Then recursively continue:

count += backtrack(index + 1)

Step 7: Backtrack

After recursion finishes, we must restore the previous state.

So we remove the value:

frequency[value] -= 1

This ensures sibling recursive branches start with the correct subset state.

Step 8: Remove the Empty Subset

The recursion counts all subsets, including the empty subset.

The problem asks only for non-empty subsets.

So the final answer is:

backtrack(0) - 1

Why it works

At every recursive step, the algorithm maintains the invariant that the current subset is beautiful.

A new value is added only if it does not create a forbidden difference of k.

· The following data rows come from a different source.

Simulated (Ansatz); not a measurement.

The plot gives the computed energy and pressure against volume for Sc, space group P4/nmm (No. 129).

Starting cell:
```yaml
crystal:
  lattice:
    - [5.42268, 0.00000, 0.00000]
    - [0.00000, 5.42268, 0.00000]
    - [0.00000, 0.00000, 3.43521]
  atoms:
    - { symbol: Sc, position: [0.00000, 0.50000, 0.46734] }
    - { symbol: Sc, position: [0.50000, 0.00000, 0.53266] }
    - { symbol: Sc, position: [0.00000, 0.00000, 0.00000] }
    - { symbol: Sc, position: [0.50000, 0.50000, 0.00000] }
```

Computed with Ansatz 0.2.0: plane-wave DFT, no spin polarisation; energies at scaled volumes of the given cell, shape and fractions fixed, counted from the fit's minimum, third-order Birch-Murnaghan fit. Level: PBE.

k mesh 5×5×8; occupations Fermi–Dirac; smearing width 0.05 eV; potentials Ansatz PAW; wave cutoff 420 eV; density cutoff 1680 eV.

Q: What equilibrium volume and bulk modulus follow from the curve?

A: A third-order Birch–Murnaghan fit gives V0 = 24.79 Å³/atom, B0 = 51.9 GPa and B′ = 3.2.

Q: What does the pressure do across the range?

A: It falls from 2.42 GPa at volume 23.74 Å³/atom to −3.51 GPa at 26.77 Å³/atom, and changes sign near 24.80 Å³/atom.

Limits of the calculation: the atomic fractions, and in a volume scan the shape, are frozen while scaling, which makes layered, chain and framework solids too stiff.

Since every subset is generated exactly once through include/exclude decisions, and invalid states are never explored, the algorithm counts precisely all beautiful subsets.

Python Solution

from typing import List
from collections import defaultdict

class Solution:
    def beautifulSubsets(self, nums: List[int], k: int) -> int:
        frequency = defaultdict(int)
        n = len(nums)

        def backtrack(index: int) -> int:
            if index == n:
                return 1

            count = backtrack(index + 1)

            value = nums[index]

            if frequency[value - k] == 0:
                frequency[value] += 1
                count += backtrack(index + 1)
                frequency[value] -= 1

            return count

        return backtrack(0) - 1

The implementation closely follows the recursive decision process described earlier.

The frequency hash map tracks which values are currently inside the subset. This enables constant-time conflict detection.

The recursive function backtrack(index) returns the number of beautiful subsets that can be formed starting from the current index.

For every element, the algorithm first explores the branch where the element is skipped. Then it checks whether including the element would violate the beautiful condition.

If inclusion is safe, the value is added to the frequency map, recursion continues, and then the value is removed during backtracking.

Finally, the empty subset is excluded from the result by subtracting one.

Go Solution

func beautifulSubsets(nums []int, k int) int {
	frequency := make(map[int]int)
	n := len(nums)

	var backtrack func(int) int

	backtrack = func(index int) int {
		if index == n {
			return 1
		}

		count := backtrack(index + 1)

		value := nums[index]

		if frequency[value-k] == 0 {
			frequency[value]++

			count += backtrack(index + 1)

			frequency[value]--
		}

		return count
	}

	return backtrack(0) - 1
}

The Go implementation mirrors the Python logic very closely.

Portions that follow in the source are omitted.